Review: The 2022 Audi S3 Confronts a Dramatically Redrawn Performance Sedan Landscape

Before you give in to the crossover lifestyle, we implore you to consider this four-door performer

The 2022 Audi S3, a performance sedan, sitting still on a gravel area with forested mountains rising in the background. We tested and reviewed the sedan, and highly recommend it.

The dashing 2022 Audi S3 in Tango Red.

By Benjamin Hunting

The 2022 Audi S3 is tasked with a seemingly impossible mission: charm entry-level luxury fans away from the steady drip of SUVs they’ve been mainlining for the last five years. To do this, it’s been given license to accentuate the advantages that a small-ish sedan has over its tall-riding rivals, namely, the kind of light-on-its-feet handling and squirt-gun acceleration that’s hard to duplicate in a more ungainly crossover.

Compounding the difficulty of its task is the revised makeup of its direct competition. In addition to taking on a contingent of mall-crawl machines, the S3 faces off against new rivals from BMW (the M235i Gran Coupe) and Cadillac (the CT4-V), as well as the continued efforts of Mercedes-AMG (the CLA 35). Once wide open, the compact four-door commons is now cluttered, with no shortage of choice available to free-thinking premium shoppers with $46,000 or so burning a hole in their pockets.

Fortunately for Audi, its long experience in setting the tone for big performance in a small package serves it well. The S3 is a welcome respite from the pummeling sport-utility tide, but more importantly, it proves that a well-conceived automobile doesn’t have to overwhelm owners in order to deliver fun behind the wheel.

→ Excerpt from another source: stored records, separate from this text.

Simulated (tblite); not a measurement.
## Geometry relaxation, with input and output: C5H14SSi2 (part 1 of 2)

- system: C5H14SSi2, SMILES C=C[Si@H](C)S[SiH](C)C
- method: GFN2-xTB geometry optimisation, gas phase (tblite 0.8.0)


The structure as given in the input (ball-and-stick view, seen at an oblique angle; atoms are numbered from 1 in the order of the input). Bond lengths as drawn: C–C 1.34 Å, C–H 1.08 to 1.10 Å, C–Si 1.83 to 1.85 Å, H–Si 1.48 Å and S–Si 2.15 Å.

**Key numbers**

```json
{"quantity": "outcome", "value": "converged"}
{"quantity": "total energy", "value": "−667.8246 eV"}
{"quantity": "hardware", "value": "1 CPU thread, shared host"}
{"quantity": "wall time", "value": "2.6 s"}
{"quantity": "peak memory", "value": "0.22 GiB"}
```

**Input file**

Enough space for passengers, enough oomph for weekend sprints.
Audi

Proportion Is Important

If there was one word that best described the 2022 Audi S3‘s formula, it would be “balance.” This is a vehicle that rises above the sum of its mechanical details and styling cues to present a compelling harmony that’s more difficult to enjoy when piloting its similarly muscular rivals.

It starts with the Audi’s package, the dimensions of which are both practical and visually pleasing. Unlike the BMW M235i Gran Coupe or the Mercedes-AMG CLA 35, the S3 sticks with a traditional three-box sedan shape that preserves rear headroom and keeps the car in tune with the larger S4 model positioned just above it in the brand’s sizing hierarchy. With more usable space than one might expect from its modest dimensions, the S3 provides the kind of adult-friendly rear seat that’s often missing even from crossovers of similar size. 

The S3 cabin occupies a similar “just right” niche when it comes to form and function. The brand’s decision to pursue a minimalist strategy for vehicle controls is evidenced by the center console’s do-everything touchpad/dial and single-nub shift control, but it’s backed up by enough redundant toggles and buttons on the stack and steering wheel that you can ignore the fancy stuff if it irks or puzzles you while driving. The decision to avoid a full piano-black apocalypse inside the sedan is laudable, and my tester’s pair of LCD screens were generally easy to navigate and quickly offered up the vehicle and entertainment info I was seeking. 

Sometimes, technology just needs to work rather than overachieve, and Audi’s gear does little to distract from the S3’s ownership experience.

Touchscreen if you want it, buttons and toggles if you’d rather skip the screen.
Audi

Four-Ring, Five-Tool Athlete

More impressive is the overall feeling imparted by the Audi S3 on the road. It’s a coming together of chassis and drivetrain that avoids the histrionics that occasionally appear when imbuing an entry-level platform with brawny levels of boost.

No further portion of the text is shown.